OREANDA-NEWS. Fitch Ratings says in a new report that the increasing take-up of long-term evolution (LTE or 4G) supports the mobile service revenues of European telecoms operators, but comes at a price as investments in network and spectrum gain importance. Fitch also believes that improvements in revenue are mainly due to the uplift in mobile average revenue per user (ARPU), as users move from 3G to 4G tariffs, rather than existing LTE users moving to a more expensive tariff with a greater data allowance.
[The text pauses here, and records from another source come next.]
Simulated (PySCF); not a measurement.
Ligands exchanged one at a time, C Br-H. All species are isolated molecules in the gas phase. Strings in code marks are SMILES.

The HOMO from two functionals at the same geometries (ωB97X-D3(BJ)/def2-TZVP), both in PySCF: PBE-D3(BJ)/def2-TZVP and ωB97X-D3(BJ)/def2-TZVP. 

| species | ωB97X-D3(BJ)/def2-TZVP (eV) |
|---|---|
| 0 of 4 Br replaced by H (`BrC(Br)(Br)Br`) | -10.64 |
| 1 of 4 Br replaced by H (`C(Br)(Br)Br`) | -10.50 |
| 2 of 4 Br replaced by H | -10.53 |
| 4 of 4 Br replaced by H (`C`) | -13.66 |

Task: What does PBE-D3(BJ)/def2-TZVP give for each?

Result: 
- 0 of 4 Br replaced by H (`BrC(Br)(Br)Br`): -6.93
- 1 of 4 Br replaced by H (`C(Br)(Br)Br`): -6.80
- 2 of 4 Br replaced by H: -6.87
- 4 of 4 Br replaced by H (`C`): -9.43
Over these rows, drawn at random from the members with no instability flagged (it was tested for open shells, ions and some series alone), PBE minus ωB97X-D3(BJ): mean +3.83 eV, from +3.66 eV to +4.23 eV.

Improving trends in mobile are key to Fitch's stable outlook for western European telecoms for 2016 as many European telecoms companies derive a significant share of revenue from mobile services. Incumbents like Deutsche Telekom, Orange and Telefonica, are benefiting from LTE take-up as mobile data revenue growth helps to offset fixed-line revenue declines.

Improving trends in mobile services should have positive implications for EBITDA, given the scalability of 3G and 4G networks. However, network quality rather than pricing is becoming a more significant competitive factor, with implications for capex. Future free cash flow generation is likely to depend on operators' investment ambitions and the quality of their networks relative to the competition. Market-leading operators usually have the highest market share of revenue and traffic, but also generate the highest mobile service revenue per MHz of spectrum. Economies of scale and greater network efficiency lead to a financial advantage, especially where price premiums for network quality are high.

The EC is proposing to open the 700MHz band to mobile services by 2020. To date, only French and German operators have secured 700MHz licences. For the remaining markets, the potential cost of these valuable frequencies remains an area of uncertainty.